Wednesday, January 19, 2011

Obama Takes A Positive Step on Cuba, Michael Shifter - Inter-American Dialogue

Obama Takes A Positive Step on Cuba
El Colombiano, January 18, 2011

[Una versión de este articulo en español está disponible aquí en el sitio de Inter-American Dialogue].

Just before he left office, Brazil's president Lula said in an interview that he was disappointed in President Obama's Latin American policy during the first two years of his term.   Nothing much had changed from the Bush era, Lula complained.  

Although he didn't say so explicitly then, it is reasonable to assume that what Lula also meant is that Obama had not made any progress in dismantling the 50 year-old US embargo against Cuba.  
This issue has long irritated Latin American governments – and divided the region from Washington.  The policy is widely seen as anachronistic, and hostage to US domestic politics. 

That is why Obama's decisions on Cuba policy announced on January 14th are significant.

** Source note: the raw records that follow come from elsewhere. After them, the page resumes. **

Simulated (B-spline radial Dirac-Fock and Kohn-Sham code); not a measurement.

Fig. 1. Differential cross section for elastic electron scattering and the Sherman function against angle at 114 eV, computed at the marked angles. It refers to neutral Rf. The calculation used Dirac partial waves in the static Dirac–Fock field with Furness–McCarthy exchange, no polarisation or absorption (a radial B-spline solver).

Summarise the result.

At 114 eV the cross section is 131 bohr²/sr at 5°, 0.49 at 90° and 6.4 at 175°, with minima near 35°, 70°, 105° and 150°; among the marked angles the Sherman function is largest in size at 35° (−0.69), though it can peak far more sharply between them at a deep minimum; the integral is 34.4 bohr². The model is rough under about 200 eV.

The administration's measures will increase people-to-people contacts between Cuban and US society (including religious and academic institutions), enable US citizens to help support the private enterprise-oriented reforms recently unveiled by the Cuban government, and expand the number of US airports that can fly directly to Cuba.

To be sure, the actual embargo – which is a matter of US law, approved by the Congress – remains in effect, but last week's announcements shows that there is room for greater US opening and engagement with Cuba, provided there is presidential commitment. 

Obama, who has been far more cautious as president than many supporters had hoped two years ago, made the decision in a way that would limit the possible political reaction.  He did so after the November elections (right before a holiday weekend) – and precisely at a moment when he seemed to be regaining his political footing and rising in the polls.  

He had a very productive "lame duck" session with the old Congress. And from all indications there had been an agreement with the Cuban government about the status of a US contractor who had been detained without charges for more than a year. 


The timing seemed right to go ahead with decisions that many within the Obama administration had been urging the president to take – and that were supported by the vast majority of Americans, and especially the left in his party.  

To be sure, sharp criticism came from predictable quarters, including Cuban Americans and other hardliners in Congress.  

They fear the changes will only end up bolstering the Cuban government.  But these steps are likely to be viewed as positive and will be greeted favorably by most in the US -- as well as Latin Americans.  
There is at least some movement on an issue that has been frozen for many years. 

The question, however, is whether this announcement will be followed by others and is part of a broader, longer-term strategy aimed at moving steadily towards normalizing relations with Cuba.  
Does the policy continue to be driven by domestic political calculations? Or will US Cuba policy now be more guided more sensibly by US interests and values?

The Obama administration deserves credit for making the most important changes in Cuba policy in decades.   Many, of course, will not be satisfied until the failed and counterproductive trade embargo itself is ended. 

This is out of the question, however, especially given the composition of the new US Congress. 

But with a measure of ingenuity and boldness at the presidential level considerable progress can be made -- even while the embargo persists. 

Further, reasonable steps would include a strong call from Obama to Congress to lift the travel ban for all Americans and cooperation on oil development in Cuba. 

2011 will be a critical year in Cuba. The economic reform measures are underway. 

Now there is a chance that, instead of standing on the sidelines or making matters worse, the US can be more constructively engaged in shaping its neighbor's uncertain future.